Re: comments on draft-newman-i18n-comparator-05.txt from Martin Duerst on 2005-09-22 (public-ietf-collation@w3.org from September 2005)

From: Martin Duerst <duerst@it.aoyama.ac.jp>
Date: Thu, 22 Sep 2005 19:34:41 +0900
To: Arnt Gulbrandsen <arnt@gulbrandsen.priv.no>, public-ietf-collation@w3.org
Cc: Philip Guenther <guenther+collation@sendmail.com>
Message-Id: <6.0.0.20.2.20050922191320.09496ec0@localhost>

At 17:24 05/09/22, Arnt Gulbrandsen wrote:

 >So, to answer Philip.
 >
 >I read the draft and pondered your confusion, but I didn't really 
understand until Cyrus talked about date collation. Thank you for 
uncovering this.
 >
 >1. Collators should get octet strings from the protocol.

Sorry, but this assumption isn't generally true. In XQuery,
collations are always applied to (Unicode) character strings.
This is somewhat due to the fact that XQuery isn't a protocol.
But there is no need to restrict the use of collators to protocols.

 >2. Collators operate on a collator-specified type. Those (most?) 
collators which operate on character strings

Up to now, my assumption was that all collations operate on character
strings, and that the 'octet' collation was either a bad name or
the exception that proved the rule (until recently, I didn't get
much of an answer on that from Chris).

 > have to convert the octet string to a character string. (For example, a 
collator which operates on unicode strings has to decode UTF-8 before it 
can sort.)

Well, the sorting routine may be using UTF-8 internally ("Unicode string"
doesn't imply a specific internal representation at all).

 >Some collators don't operate on character strings. Ascii-numeric is a 
case in point. Those have to parse the parse the octet string and work on 
the resulting value.

No, my understanding would be that they have to parse the
*character* string and work on the resulting value.
(note that any serious collator has to in one way or
another parse the string, e.g. to separate base letter,
diacritics, and case, or whatever).

 >Cyrus Daboo mentioned a collator which sorts dates. That collator has to 
specify a date format (perhaps by reference), parse that format, and 
sort/compare the dates in its internal format.
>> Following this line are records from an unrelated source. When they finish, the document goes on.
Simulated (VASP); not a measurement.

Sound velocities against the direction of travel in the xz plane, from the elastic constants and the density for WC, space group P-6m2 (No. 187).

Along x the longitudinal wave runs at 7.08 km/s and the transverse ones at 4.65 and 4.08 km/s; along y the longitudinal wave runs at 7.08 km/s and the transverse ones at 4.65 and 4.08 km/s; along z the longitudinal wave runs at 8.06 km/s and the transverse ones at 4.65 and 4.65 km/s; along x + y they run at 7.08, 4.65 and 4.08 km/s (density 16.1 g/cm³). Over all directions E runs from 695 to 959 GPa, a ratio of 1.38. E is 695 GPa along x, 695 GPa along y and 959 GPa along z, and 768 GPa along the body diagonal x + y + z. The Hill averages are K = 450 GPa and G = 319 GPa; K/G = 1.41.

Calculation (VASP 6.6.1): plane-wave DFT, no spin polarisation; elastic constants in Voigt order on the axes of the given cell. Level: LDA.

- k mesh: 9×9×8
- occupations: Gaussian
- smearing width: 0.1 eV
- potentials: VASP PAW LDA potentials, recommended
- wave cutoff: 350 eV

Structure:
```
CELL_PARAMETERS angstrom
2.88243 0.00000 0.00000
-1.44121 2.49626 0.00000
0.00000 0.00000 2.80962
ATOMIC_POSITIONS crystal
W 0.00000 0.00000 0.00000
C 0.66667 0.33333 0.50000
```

Still, the input would be a character string, wouldn't it?
(internal date formats that are not character strings
are usually constructed so that sorting is trivial, i.e.
no parsing needed).

 >The ascii-numeric collator needs rewriting so it speaks of numeric 
comparison, rather than digit strings. No logical change, just a change of 
wording to emphasise the numeric nature of the objects more than the ASCII 
representation. (I'll specify unbounded integers. Not 32-bit, not 64-bit.)

I'm not sure I agree. It looks like an interesting generalization,
but I don't think we need to go that far just to solve the i;octet
issue. Also, it no longer cover the issue of using a numeric
collator for cases such as XQuery, and even simple cases such
as a Unix sort command (immagine that it would come with an
option to specify a collator for a field).

 >3. Any implementation is of course free to optimise. This is about the 
specification of collators only.
 >
 >I'll rewrite the draft to improve ascii-numeric, describe the split, 
specify what happens when the octet string doesn't follow the collator's 
expected format or isn't within the collator's domain,

If you expand the model, there are a lot of other cases where formats
may not match or there is a domain problem.

Thinking about it a bit in the last few days, the i;octet collator's
problem isn't the lack of domains, it's that there are two domains
for it. As an example, consider a set of strings encoded in UTF-16-BE.
Should i;octet be applied to the raw binary form, or should it be
applied after converting to UTF-8. The later results in a simple
ordering by Unicode codepoint, the former doesn't.

We definitely need a predefined (and hopefully easy to understand)
name for the later. If there is any protocol/format/language that
needs the former, I think they should get it, but they should have
to explicitly mention that, and they should be aware of the fact
that they are committing a layer violation.

This is not just theory: Many implementations these days read
in data and convert it to (their preferred form of) Unicode
before doing anything else with it, and having to reconstruct
the original octet sequence may be impossible or extremely
annoying.

Regards,    Martin.

Received on Thursday, 22 September 2005 10:36:46 UTC